Go ask the EU and the US, said Russia Foreign Minister Sergei Lavrov when asked if Georgia should worry about Ukraine-style troubles this summer. “You should ask the EU and the US if they have some plans in mind for the Georgian government if it fails to do what is expected of it,” Lavrov told journalists on May 6.
Georgia is expected to sign an association pact with the European Union this June. Commotion over Ukraine's similar plans contributed to pulling that country into a separatist war. But Moscow squarely puts the blame on the West. “The EU had a near-hysterical reaction to the legitimate decision of the Ukrainian president [Victor Yanukovich] to postpone the agreement,” Lavrov said. “Then, public rallies were organized and the radicals jumped on the bandwagon.”
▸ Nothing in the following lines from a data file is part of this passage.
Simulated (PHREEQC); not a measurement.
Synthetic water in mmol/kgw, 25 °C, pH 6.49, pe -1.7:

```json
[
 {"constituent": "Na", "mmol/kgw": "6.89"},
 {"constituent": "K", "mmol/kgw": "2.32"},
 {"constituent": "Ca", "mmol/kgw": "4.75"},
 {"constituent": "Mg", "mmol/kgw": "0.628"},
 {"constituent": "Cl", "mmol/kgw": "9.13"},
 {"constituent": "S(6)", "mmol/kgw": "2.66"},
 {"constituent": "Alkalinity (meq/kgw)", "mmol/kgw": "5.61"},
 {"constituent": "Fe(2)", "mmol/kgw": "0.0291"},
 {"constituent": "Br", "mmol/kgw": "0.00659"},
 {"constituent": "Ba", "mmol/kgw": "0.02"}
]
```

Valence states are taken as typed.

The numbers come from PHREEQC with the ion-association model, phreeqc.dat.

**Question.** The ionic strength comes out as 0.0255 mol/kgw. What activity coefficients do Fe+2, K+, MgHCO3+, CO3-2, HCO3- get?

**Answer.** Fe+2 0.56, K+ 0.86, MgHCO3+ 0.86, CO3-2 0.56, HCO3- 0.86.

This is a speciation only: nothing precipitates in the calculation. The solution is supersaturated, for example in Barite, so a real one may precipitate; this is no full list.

He passed the buck to Brussels and Washington for any potential similar developments in Georgia after pen meets paper on the EU association agreement. “Not to sound rude, but this question is better put to people there [the EU and US],” Lavrov said. “We do not go around changing regimes and making color revolutions; especially with a brown hue, as is the one in Ukraine,” he added, referring to Russian allegations of the interim Ukrainian government's so-called "fascist" inclinations.
He expressed the hope that Georgia has a sober understanding of current events in the region.
Perhaps to help Tbilisi stay clear-headed on this score, Moscow announced plans to move 80,000 new armored personnel carriers to separatist Abkhazia; like Crimea, another Black-Sea Russian hangout.
Lavrov said, though, that he is not aware of any plans by Abkhazia and fellow breakaway buddy South Ossetia to follow Crimea’s suit and accede to Russia. “Abkhazia and South Ossetia are our partners and we will respect the path they chose,” the minister said.
Tbilisi has shied away from a response, but it cannot ask enough for Western help to provide a secure path to the signing of the association agreement. The EU, which is more keen to move euros than armored vehicles into an ally’s territory, on May 6 announced the handover of 30 million euros [roughly $41.76 million] to Georgia to complement ongoing assistance for Tbilisi’s European plans.